Saturday, November 1, 2014

MIXED-MARRIAGE BETWEEN MUSLIMS AND NON-MUSLIMS



   MIXED-MARRIAGE BETWEEN MUSLIMS
 AND NON-MUSLIMS

            One of the problems faced by people especially the Muslims in this era of globalization is the mixed-marriage and its consequence, not between two different cultural backgrounds, but of two different religions. What is meant by mixed-marriage here is between (a) non-Muslim males and Muslim females, and (b) Muslim males and non-Muslim females, as follows:
  1. Non-Muslim Males and  Muslim Females:
It is prohibited for a non-Muslim male to marry a Muslim female. This is the unanimous opinion of Muslim scholars, based on the following Qur’ānic verses:
1.         …and give not (your daughters) in marriage to mushrikīn [i.e., pagans, idolaters and disbelievers in the Oneness of Allah, and His Messenger Muhammad s.a.w] till they believe (worship Allah Alone)” Q. 2:221)
2.       …and if you ascertain that they are true believers send them not 
back to the disbelievers. They are not lawful (wives) for the disbelievers,nor are th edisbelievers lawful (husbands) for them.” (Q. 60:10). Should this marriage not be dissolved there would be danger of falling back to infidelity, as husbands are generally strong in influencing their wives to their tradition, religion and way of life, whereas wives have generally more tendency to follow and obey their husbands.
3.       …they [the idolaters] invite you to the Fire, but Allah invites (you) to Paradise and forgiveness by His Leave…” (Q. 2:221). Infidelity will definitely lead to Hellfire, whereas Allah calls people to Islam which will lead them to Paradise and His forgiveness. Although this verse mentions the idolaters (mushrikīn) which were the vast majority of people in the early period of Islam, they include any kind of infidelity, so that a Muslim woman is not allowed to marry a non-Muslim man.
4.       “…And never Will Allah grant to the disbelievers a way (to triumph) over the believers.” (Q. 4:141). As Islamic law disallows the wilāyah (sovereignty, rule, close association, allegiance, loyalty) of non-believers (including People of the Book, namely, the Jews and the Christians) towards the believers in general, it includes marriage.
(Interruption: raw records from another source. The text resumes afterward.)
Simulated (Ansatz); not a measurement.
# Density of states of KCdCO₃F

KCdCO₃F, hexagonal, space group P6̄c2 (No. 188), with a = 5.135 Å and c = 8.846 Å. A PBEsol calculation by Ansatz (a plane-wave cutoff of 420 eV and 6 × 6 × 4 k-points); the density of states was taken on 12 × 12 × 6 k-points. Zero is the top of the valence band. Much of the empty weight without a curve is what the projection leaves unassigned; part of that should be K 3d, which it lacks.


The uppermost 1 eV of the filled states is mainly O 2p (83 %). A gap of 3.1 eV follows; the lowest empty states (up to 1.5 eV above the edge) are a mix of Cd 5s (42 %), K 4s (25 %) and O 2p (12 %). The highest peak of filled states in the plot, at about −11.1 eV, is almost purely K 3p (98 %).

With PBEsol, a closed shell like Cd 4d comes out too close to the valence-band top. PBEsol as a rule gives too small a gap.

B.     Muslim Males and Non-Muslim Females
Muslim males are allowed to marry non-Muslim females exclusively among the Ahl al-Kitāb (the People of the Book). They are the Jews and the Christians, based on the Qur’anic verse:  “Lest you (pagan Arabs) should say, ‘The Book was sent down only to those sects before us (the Jews and the Christians)…’” (Q. 6:156). The permission for Muslims to marry women among the People of the Book is based on the following verse:  
Made lawful to you this day are al-t.ayyibāt [all kinds ofhalal (lawful) food, which Allah has made lawful (meat of slaughtered eatable animals, milk products, fats, vegetables and fruits). The food slaughtered cattle, eatable animals) of the people of the Scripture (Jews and Christians) is lawful to you and yours is lawful to them. (Lawful to you in marriage) are the chaste women from those who were given the Scripture (Jews and Christians) before your time when you have given their due Mahr (bridal-money given by the husband to his wife at the time of marriage), desiring chastity (i.e., taking them in legal wedlock) not committing illegal sexual intercourse, nor taking them as girl friends… (Q. 5:5).

In this verse Allah gives permission to marry chaste women among Muslims as well as among the Jews and the Christians, as chastity is an important factor for the success of harmonious married life.
The permission for Muslim males to marry Jewish and Christian women (who are not hostile but friendly to Islam) is that both Judaism and Christianity have many things in common with Islam. Both also belong to revealed religions, they believe in one God, angels, prophets sent by Allah to guide human beings, the Scriptures as well as the Last Day. Because of this similarity it would not be difficult for these wives to convert to their husbands’ religion, Islam. Moreover, they would feel comfortable that some of their faiths are shared with those of their husbands. The case would be different if their husbands were non-Muslims and did not share the beliefs of their wives.
There are many examples in Islamic history where Muslims married Jews and Christians, among which are ‘Uthmān ibn ‘Affān r.a. married Nā’ilah bint al-Farāfis.ah, a Christian who converted to Islam at his presence, and H.udhayfah r.a. who married a Jewish woman from Madā’in (Ctesiphon, former capital of the Persian Empire).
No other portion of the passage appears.